But for at least 100 years before the Roman Conquest in AD 43, this area was the heartland of one of the most powerful of the British tribes, the Catuvellauni. 

Today some of the earthworks that defined their tribal capital can still be seen.  The earliest and most impressive are at Wheathampstead, to the north of Verulamium. 

With a prosperous economy based on farming, the Catuvellauni were able to obtain fine Roman goods to use alongside their own.  In the decades before the conquest they traded wheat and slaves for wine, olive oil, fine metalwork and pottery. 

The tribe did not resist Roman rule after AD 43, and may have welcomed it. 

Very soon, Verulamium began 400 years of development as a planned Roman town, beginning with a ditched enclosure, a regular pattern of streets and straight roads linking the town to others in Britain.  The new town had a privileged status and may have been self-governing.  Its inhabitants enjoyed the advantages of a more sophisticated Roman way of life. 

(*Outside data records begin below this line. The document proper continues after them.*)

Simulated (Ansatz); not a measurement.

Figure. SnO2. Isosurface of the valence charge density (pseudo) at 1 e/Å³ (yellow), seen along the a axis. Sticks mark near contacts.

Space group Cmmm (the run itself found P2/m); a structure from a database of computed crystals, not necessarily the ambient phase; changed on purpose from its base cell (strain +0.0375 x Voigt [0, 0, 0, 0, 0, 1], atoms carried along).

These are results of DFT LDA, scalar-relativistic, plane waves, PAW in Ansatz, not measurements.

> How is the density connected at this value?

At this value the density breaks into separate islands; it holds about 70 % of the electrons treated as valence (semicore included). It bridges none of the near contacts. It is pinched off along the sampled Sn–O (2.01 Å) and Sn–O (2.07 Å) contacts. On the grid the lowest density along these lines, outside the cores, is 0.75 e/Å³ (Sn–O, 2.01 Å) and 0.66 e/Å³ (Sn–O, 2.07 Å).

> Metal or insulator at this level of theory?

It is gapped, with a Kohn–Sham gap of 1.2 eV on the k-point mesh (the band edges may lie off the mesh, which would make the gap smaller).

Other tribes were not so easily won over.  In AD 60 or 61, Boudicca, Queen of the Iceni of East Anglia marched against the invaders.  She destroyed the Roman towns of Colchester, London and Verulamium before her forces were eventually defeated. 

It took 20 years for Verulamium to recover.  During this time the great municipal buildings were constructed. 

At the heart of the town was the Basilica, the seat of local government.  In the great hall, justice was dispensed. 

Next to the Basilica was the Forum, the main commercial and business centre of the town.  It was also the place where public meetings and open markets were held.  And facing the Basilica, there were temples to the state gods of Rome, and the Emperor. 

The triangular temple was unique in Roman Britain, and owed its shape to its location where the road from London divided inside the town.  It’s likely that the goddess Cybele and her consort Attis were worshipped here. 

The audience came to the theatre to see plays and hear readings from classical writings and listen to music and singing.  Bullfighting and bear-baiting are also likely to have taken place. 
Its close proximity to a temple suggests that it was also used for religious festivals. 

By AD 200, the character of the town changed again following a catastrophic fire.  Trades and industries stagnated and municipal buildings were neglected. 

However, several impressive town houses were built set within secluded gardens and orchards. 

This house had at least 33 rooms which included reception and dining rooms, kitchens, small domestic shrines, as well as servants’ quarters and store rooms. 

Some rooms were decorated with colourful mosaic floors and fine wall paintings. 

Principal rooms were heated by under-floor systems or hypocausts.  The heat was produced in a furnace outside the building and the hot air drawn through channels beneath the floor and up box flues in the walls. 

By AD 270, the Roman Empire faced uncertain times.  This may be why Verulamium was encircled by a wall two miles in length.  Now the town could only be entered through four main gateways. 

The rise of Christianity was one of the forces troubling the Roman Empire at this time, and the practice of this new religion was forbidden. 

Alban, a Roman citizen of Verulamium, was tried and executed after sheltering a Christian priest and becoming a Christian himself.  He became Britain’s first martyr and gave his name to the town of St Albans.  A shrine and probably an early church grew up near to the place of Alban’s execution. 

Although by AD 410, Roman rule in Britain had ended, the Roman way of life continued for a generation or two. 

It is likely that over the next 500 or 600 years a settlement of wooden buildings grew up amidst the ruins of the Roman town. 

As Verulamium decayed, the new monastic and market town of St Albans prospered on the hill above it. 

The great buildings of Verulamium were demolished and their materials used to build the Norman Abbey. 

Little of Roman Verulamium remains standing and today only parts of the town wall are visible above ground level. 

[Mortimer Wheeler]: “We are standing on the site of the ancient city of Verulamium, the civic predecessor of St Albans.  Verulamium was a city for a century or more before London ……”

But excavations begun by Mortimer and Tessa Wheeler in 1930 have increased our understanding of the town and its people.  Verulamium Museum displays many of the wonderful objects from these excavations. 

Discoveries are still being made and slowly Verulamium continues to give up its stories and its secrets.